Outgoing FSCS CEO calls for more targeted approach to financial protection
13 March 2019
Outgoing Financial Services Compensation Scheme (FSCS) chief executive Mark Neale has called for the regulator to prioritise protection of consumers, with over half of compensation costs resulting from mis-selling or bad advice.
In his speech to the UK Finance’s Retail Banking Summit, Neale said over 60% of the £3.3 billion paid out in compensation during his nine-year tenure was due to mis-selling and bad advice, with a significant proportion arising from transferring money from occupational schemes in order to invest in risky and illiquid assets.
FSCS has paid out compensation of £581 million for such claims in the five years since 2014/15, compared to just £80 million in the four years prior to the pension freedoms.
According to Neal, the industry would benefit from a more targeted approach in protecting consumers, with the wide range of retirement products currently protected making it difficult for consumers to understand. He believes FSCS should exclude a number of unregulated investment and retirement products that have led to the increased FSCS pay-outs in recent years.
Alongside this, Neal argued that the level of compensation for this targeted range should be significantly increased so that no consumer is at risk of losing a major part of their pension if they are mis-advised about how to invest.
He said: “FSCS’s compensation payments are an index of a market in trouble, which is highlighted by the fact that claims and payouts are rising. It results from a market characterised by a bewildering array of products, by complexity – some deliberate – and by profound information asymmetry.
“It is delusional to think that any regulator could police such a fragmented market to anticipate harm before it manifests itself, rather than to react to its occurrence. Consequently, I advocate prioritising protection of the consumer over maximising choice. This means better and clear incentives to save for retirement; simpler products and more default options; and better targeted communications, including about FSCS, when they matter to consumers.”
In his speech, Neal also said pension products could be kite marked by the FCA to ensure confidence among consumers that they are buying good value, which he believes will be particularly helpful to consumers who do not have strong views of their own.

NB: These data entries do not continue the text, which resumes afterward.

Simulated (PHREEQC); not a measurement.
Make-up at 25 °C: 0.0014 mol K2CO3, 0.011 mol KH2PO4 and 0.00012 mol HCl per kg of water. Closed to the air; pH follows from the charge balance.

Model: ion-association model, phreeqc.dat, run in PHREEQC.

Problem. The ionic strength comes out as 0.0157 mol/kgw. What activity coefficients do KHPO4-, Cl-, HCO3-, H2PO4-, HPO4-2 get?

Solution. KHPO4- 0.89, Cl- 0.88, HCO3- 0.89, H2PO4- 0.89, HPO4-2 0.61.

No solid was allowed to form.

Responding to Neale’s comments, Pensions director at Aegon Steven Cameron said:
“The suggestion that unregulated investments should be taken outside the scope of the FSCS is bold, but worth considering, provided this doesn’t dilute consumer protection. Unregulated investments have been a key source of increases in compensation claims.
Some have wrongly blamed Self Invested Personal Pensions, but many SIPPs including Aegon’s, do not allow unregulated investments.
We’ve previously called for those advisers recommending unregulated investments to pay higher FSCS levies, effectively moving to ‘risk based levies’ so those firms undertaking riskier activities, more likely to result in FSCS claims, pay more in. Mark Neale’s proposal goes further. At Aegon, we don’t believe unregulated investments have a role in mainstream financial services products including drawdown.
“FSCS levies have risen sharply in recent years, placing an increasing burden on the vast majority of professional advisers who don’t generate claims. The many who have never made such recommendations are paying, both in terms of reputation and financially, for the unsuitable advice of the very few.
“Anything which cuts down the compensation bill without adversely affecting consumer protection should be given serious consideration.”